Bankster-by-Confetti-(flickThe Banksters have been fighting tooth and nail against financial reform, and have been having a good bit of success while the nation is focused on health care reform. Their strategy is the same as it always is: they call on the members of Congress with money past and future peeking out of their pockets; they invent some minimal justification for the weakest possible regulation; and they find someone to front for their faulty arguments.

Members of Congress, like most of us, aren’t that knowledgeable about financial matters, and have internalized the bizarre notion that it’s dangerous for government to interfere with the free market. Members don’t really look that hard at the explanations, and instead focus on the money, and the complaints of their constituents, even when those complaints are baseless.
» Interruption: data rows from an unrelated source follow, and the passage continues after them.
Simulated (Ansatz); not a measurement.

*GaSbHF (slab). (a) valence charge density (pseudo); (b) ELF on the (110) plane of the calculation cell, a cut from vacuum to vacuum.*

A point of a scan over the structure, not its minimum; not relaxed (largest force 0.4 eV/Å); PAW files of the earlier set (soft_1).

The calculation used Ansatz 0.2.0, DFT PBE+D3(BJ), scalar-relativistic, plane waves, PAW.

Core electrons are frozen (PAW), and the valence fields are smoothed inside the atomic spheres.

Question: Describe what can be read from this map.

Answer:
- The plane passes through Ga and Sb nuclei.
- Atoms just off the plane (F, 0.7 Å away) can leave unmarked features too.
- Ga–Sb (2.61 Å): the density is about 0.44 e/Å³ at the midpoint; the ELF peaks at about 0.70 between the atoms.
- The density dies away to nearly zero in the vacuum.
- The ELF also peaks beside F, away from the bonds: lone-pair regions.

We can make a difference if we are informed and passionate, but if we want to win, we need allies who will make it hard for the Republicans to maintain a solid front and impossible for Democrats to stay warm in the cash-lined pockets of the financial elite.

One example of the bankster strategy is their defeat of judicial modification of mortgages in bankruptcy, which is known among practitioners as cramdown (explanation below). When the House passed an amendment to allow modification in bankruptcy, the banksters were faced with a real problem. It would actually work, and would benefit many homeowners.

But, banks and the holders of investments in those pools of mortgages called collateralized debt obligations or collateralized mortgage obligations would have to book their losses immediately. It would disrupt their long-term goal of getting the Treasury to buy out their garbage at above-market prices.

So, they did what they are good at: they made up a bunch of barely plausible justifications, and sent someone else out to do their dirty work. They bellowed that judicial modification would cause an increase in future mortgage rates, and would hurt community banks. For the Republicans and their base, they made the laughable argument that activist judges would be interfering in the free market. The first argument is false: the House allowed modification only for existing mortgages, and only for a short time. The rest of the claim was debunked here. Judges routinely modify all kinds of secured debt in bankruptcy, so that is absurd.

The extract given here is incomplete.